As a huge Jude Law fan, I was interested to check out this British curiosity from 1994. It's a strange film representing disenfranchised youths which is part action mayhem with slight undertones of sci-fi. "Shopping" is, perhaps, what one would call a great example of style over substance. The "near future" setting creates an interesting visual mood, the soundtrack is propulsive, the camera work is stylized, and the leads are certainly attractive. Better at evoking an ambience than telling a story, "Shopping" tends to divide audiences. As a love it or hate it proposition, however, I fall somewhat in the middle. There tends to be little in actual character development and, thus, our principles can appear quite unlikable--but for those that like fast cars and loud wrecks, there is much to recommend "Shopping."
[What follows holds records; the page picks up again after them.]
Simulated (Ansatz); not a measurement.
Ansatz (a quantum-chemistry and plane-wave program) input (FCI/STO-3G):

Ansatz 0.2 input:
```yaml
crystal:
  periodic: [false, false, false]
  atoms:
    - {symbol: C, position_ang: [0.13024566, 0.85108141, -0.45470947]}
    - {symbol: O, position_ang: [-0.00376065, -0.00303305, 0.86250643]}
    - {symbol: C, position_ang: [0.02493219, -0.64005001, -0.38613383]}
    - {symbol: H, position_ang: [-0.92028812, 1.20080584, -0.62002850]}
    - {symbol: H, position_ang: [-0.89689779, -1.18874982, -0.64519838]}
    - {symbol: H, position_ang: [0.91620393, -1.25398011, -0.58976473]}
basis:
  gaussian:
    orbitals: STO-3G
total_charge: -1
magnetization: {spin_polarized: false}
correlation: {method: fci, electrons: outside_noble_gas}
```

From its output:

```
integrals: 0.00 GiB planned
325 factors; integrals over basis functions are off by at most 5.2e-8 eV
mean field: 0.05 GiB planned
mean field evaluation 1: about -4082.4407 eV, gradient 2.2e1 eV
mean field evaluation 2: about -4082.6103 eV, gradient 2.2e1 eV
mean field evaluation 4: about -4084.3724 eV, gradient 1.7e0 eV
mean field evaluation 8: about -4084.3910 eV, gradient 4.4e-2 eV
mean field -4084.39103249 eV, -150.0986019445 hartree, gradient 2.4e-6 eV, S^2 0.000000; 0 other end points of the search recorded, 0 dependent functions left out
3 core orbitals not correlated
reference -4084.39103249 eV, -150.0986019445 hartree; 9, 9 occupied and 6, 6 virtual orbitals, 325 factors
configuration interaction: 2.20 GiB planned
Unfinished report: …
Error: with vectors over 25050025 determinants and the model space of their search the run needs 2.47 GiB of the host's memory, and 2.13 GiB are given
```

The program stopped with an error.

Law, with Sadie Frost (prior to their marriage and subsequent divorce), plays part of a gang of teens who for sport steal cars, joyride, and for that extra thrill--smash the cars through plate glass windows! Then they trash the places they've crashed into--really a charming hobby. There is an anarchy to the bunch, a nihilism, a selfishness. While I think the film wants us to ascribe a deeper socio-political meaning to their acts of rebellion--in truth, they just come off as a bunch of criminal brats. Anyone who has a different purpose, aside from meandering through the chaos, is instantly positioned as a villain whether it's Jonathan Pryce as a policeman trying to help straighten the kids out or Sean Pertwee as a cohort who might turn into a real gangster. Of course, everything boils down to a final job and a final confrontation but the ending may leave some wanting.
"Shopping" does have a certain appeal, but it lacks a strong screenplay or thru-line. I enjoyed it well enough once, but I'd probably not watch it again. I was mainly interested in the actors and the "Blade Runner" visuals. With so many films of a similar nature available, I'm not sure whether "Shopping" is distinctive enough or solid enough to be accepted as a noteworthy new DVD for modern viewers (especially younger ones that will lack a certain nostalgia factor). If it sounds like your thing, you'll probably like "Shopping." A curiosity, at best, the film lacks the focus or conviction to make it truly great. But it's always good to see Sean Bean (a gangster, of course). KGHarris, 1/11.